The sun rose at 6:02 a.m., and some of us were already at the coffee bar on the portside. We had a gentle wind from the southeast of 3 knots with a bright sun. This is a rare event, as such low wind rarely produces a swell of 1.5 meters. The conversation at breakfast also included the ship’s movement last night. By 10:00 p.m., winds gusted to 40 knots; yet redoubtable Sea Cloud rode it admirably. At 8:40 a.m., the captain ordered the sailors aloft, and the sails were fully furled by 9:15 a.m. Next, photographer Massimo Bassano gave another very helpful talk on photography. Following a wonderful buffet lunch on the Lido Deck, we boarded our coaches for a visit to two famous sites: the Nuragic settlement of St. Cristina di Paulilatino and the Nuragi Losa. The term given to the people Nuragi is derived from a mysterious root word “nur,” meaning “heap of stones,” the characteristic element of their building.

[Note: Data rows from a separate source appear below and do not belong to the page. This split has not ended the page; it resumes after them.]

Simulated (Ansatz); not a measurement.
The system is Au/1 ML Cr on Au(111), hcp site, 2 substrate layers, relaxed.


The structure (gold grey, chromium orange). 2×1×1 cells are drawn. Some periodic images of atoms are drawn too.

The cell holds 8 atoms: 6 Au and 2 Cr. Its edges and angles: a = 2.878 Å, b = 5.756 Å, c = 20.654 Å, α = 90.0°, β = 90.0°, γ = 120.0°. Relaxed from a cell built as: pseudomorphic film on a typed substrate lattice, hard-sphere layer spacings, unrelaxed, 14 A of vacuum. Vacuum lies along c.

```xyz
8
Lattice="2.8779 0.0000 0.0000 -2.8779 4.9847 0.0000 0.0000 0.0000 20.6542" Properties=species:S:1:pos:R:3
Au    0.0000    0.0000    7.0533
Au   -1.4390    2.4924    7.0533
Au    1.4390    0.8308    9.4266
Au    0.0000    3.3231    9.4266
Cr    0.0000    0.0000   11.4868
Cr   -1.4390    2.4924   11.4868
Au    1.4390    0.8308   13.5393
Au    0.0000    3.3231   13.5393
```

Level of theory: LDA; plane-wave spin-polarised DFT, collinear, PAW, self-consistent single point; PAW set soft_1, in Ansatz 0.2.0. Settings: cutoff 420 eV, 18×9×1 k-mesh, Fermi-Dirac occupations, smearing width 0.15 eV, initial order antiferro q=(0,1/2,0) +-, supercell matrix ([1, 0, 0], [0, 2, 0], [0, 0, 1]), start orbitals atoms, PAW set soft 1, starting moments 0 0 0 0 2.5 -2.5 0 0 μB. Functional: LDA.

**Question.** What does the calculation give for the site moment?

Unlike the Nuragic site we visited yesterday, the Su Nuraxi di Barumini (ca. 1400 BCE-550BCE), Saint Cristina is a temple sanctuary centered on a sacred well. Although they were animists and saw divinity in all aspects of nature, the Nuragi people had a special reverence for water as the source of life. They built sacred wells where worshipers descended beneath the ground and worshiped the water as a precious gift from Mother Earth. The well site was protected by a “tholos,” a roof structure built in the corbel manner. We descended about 20 steps to a depth of 25-feet below the ground and saw the sacred pool and the magnificent tholos roof with an oculus opening in the top. These sacred wells clearly identified with a female fertility divinity, which is evident in their visual triangular geometry. Archaeologists hypothesize that these cultic wells were so important that they served the entire island, and that even those tribal groups who were hostile to one another came together peacefully to worship. The celebrations at these crucial sites could last for several days, and it appears this allowed groups to make decisions that affected the various tribal groups represented. As time went on, habitations grew up around these sacred wells. It should be noted that “sacred wells” exist in many cultures. For example, Ireland is dotted with sacred wells that continued to be used in Christian times and indeed even in the present. The Orkney Islands have analogs to the Nuraghi towers in their “Brochs.” We then visited the Nuragi Losa, one of the largest of the Nuragi on Sardinia. We entered the main chamber and saw the cyclopean walls, and then we climbed between the walls to the very top where we had a 360-degree view of the countryside. After Nuragi Losa, we traveled to a wonderful farmhouse and sampled genuine local cuisine. We were feted by traditional Sardinian dancers in costume. We returned home to the lovely awaiting Sea Cloud and were onboard by 9:45 p.m.–a rich and satisfying day.